Friday, January 12, 2018

Say it out loud

Earlier this week I was picking up the kids from daycare and I noticed a birth announcement hung in the window of one of the classrooms. Specifically, it belonged to what I over the past nine years or so have come to recognize as the sub-category of "daycare birth announcement" where it's not an actual glossy photo printed on cardstock and suitable to mail to grandparents and be subsequently hung on the fridge for all to admire. Rather, it's a snapshot of the newborn blown up and photocopied in black and white with some handwritten details added on top. Which is fine! I have no beef whatsoever with this practice, which seems both practical, effort-efficient and appropriate for the care provider setting.

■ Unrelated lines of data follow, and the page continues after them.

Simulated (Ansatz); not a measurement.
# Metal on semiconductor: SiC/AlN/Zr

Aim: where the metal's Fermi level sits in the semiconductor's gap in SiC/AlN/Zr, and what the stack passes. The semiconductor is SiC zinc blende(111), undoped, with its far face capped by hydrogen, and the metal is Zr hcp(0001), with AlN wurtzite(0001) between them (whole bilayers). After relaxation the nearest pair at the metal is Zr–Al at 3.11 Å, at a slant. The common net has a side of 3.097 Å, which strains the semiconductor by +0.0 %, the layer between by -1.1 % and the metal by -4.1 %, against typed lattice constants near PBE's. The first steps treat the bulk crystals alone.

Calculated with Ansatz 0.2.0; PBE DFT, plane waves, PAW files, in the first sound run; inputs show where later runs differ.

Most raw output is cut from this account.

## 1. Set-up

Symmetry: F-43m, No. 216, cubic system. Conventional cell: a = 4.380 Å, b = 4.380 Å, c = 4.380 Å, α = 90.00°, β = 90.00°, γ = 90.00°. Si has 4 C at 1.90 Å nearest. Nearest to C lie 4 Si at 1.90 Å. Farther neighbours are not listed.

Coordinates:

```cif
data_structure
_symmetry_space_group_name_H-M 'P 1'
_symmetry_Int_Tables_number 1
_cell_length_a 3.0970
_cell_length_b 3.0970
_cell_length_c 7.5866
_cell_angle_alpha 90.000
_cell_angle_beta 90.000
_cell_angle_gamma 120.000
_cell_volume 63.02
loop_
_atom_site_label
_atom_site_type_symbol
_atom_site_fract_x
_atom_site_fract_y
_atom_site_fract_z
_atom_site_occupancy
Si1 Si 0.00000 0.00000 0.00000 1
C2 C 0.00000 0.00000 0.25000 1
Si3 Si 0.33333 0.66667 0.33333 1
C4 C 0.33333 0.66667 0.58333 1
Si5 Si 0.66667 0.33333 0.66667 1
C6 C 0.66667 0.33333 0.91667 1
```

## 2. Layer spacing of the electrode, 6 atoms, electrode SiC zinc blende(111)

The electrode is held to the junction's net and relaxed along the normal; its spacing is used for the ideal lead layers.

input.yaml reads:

This announcement had two messages scrawled on either side of the grayscaled, very babyish-looking baby. On one side it read "Congratulations Jones Family!". I will pause here to note that, in the interest of preserving privacy (not to mention the fact that I legit do not remember the family surname because that's really not the point of this story), 'Jones' was not really the middle word. However, this next part is, I swear, faithfully reproduced verbatim: "Welcome Baby Hughie!"

Baby Hughie.

Baby.

HUGHIE.

Not a thing in the world wrong with the name Hugh. Nothing particularly bad about indulging in the diminutive version Hughie, especially in reference to a newborn. And certainly I've been known to refer to infants (and, to be honest, all the way through toddlerhood) as Baby So-and-so. But put them all together ...

I mean, did they not hear it in their head?

Or did they just not know this was a thing?

Maybe they just didn't know it was a thing. Cultural literacy is a precious and rapidly vanishing commodity.